Distressed businesses in Australia try to buy themselves valuable "turnaround time" by restructuring either formally or informally. The formal restructure is usually via the Voluntary Administration (VA), whilst the informal restructure usually involves refinancing existing debt facilities to free up securities and access more capital against those securities.
If you want to see a history of the VA process in Australia, or a summary of recent legislative reforms to the VA process, follow the links highlighted here.
It is important to understand that both of these financial engineering measures do little more than buy time. They take away the immediate problem (inadequate access to working capital), but don't by themselves solve the underlying problems that caused that shortage in the first place.
Distressed business need to use the "bought time" wisely if they are going to prosper in the longer term. They need to do four simple things: They need to (1) generate sufficient revenues at (2) adequate margins whilst at the same time managing (3) overheads and (4) the capital structure.
Here is a simple tool - the Ninja Business Turnaround Matrix - that might be used to analyse the chances of success. Note that it is (quite obviously we think) designed for the SME scenario. Here projected (After) and actual historical (Before) monthly revenues are compared. The actions that are hoped to give rise to any improvements are listed, along with their chances of success. By using this tool to review the proposed turnaround, the credibility of the exercise can be gauged. What needs to be done? What skill sets and resources need to be acquired in order to implement the proposed actions? What will the business look like after the turnaround? What are the areas of the turnaround that require the most attention (the low probability of success items).

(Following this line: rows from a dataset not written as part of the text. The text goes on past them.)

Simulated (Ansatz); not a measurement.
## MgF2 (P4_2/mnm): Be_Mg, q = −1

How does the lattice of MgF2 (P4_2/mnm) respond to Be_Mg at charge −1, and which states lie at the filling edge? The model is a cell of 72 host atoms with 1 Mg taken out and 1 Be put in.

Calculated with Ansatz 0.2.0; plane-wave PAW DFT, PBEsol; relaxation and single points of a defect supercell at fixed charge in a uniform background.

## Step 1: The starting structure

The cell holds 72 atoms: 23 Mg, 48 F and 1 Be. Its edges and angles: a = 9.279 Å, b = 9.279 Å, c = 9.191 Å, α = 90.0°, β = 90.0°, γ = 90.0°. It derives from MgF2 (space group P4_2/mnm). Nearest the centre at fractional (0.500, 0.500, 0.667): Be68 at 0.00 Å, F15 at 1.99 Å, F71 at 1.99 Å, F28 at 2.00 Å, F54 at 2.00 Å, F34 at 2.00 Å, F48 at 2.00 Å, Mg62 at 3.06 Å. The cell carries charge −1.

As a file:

Each "Action Item" listed needs to be explored for its alignment to both the proposed core strategy of the business and the "business model" itself. Challenging issues surrounding market positioning strategies for example (that will underpin revenue forecasts) need to be understood and addressed. These deeper issues will be considered in future posts.
Regardless of the tool or framework used to analyse the turnaround, the questions raised by the matrix need to be resolved before an expensive formal restructuring is considered and before the owners of the business bet more of their personal assets on the future of the business. If you are looking for formal restructuring advice, the Cash Flow Ninjas recommend you consult the directory of the Australian Chapter of the Turnaround Management Association.
As always I look forward to your comments.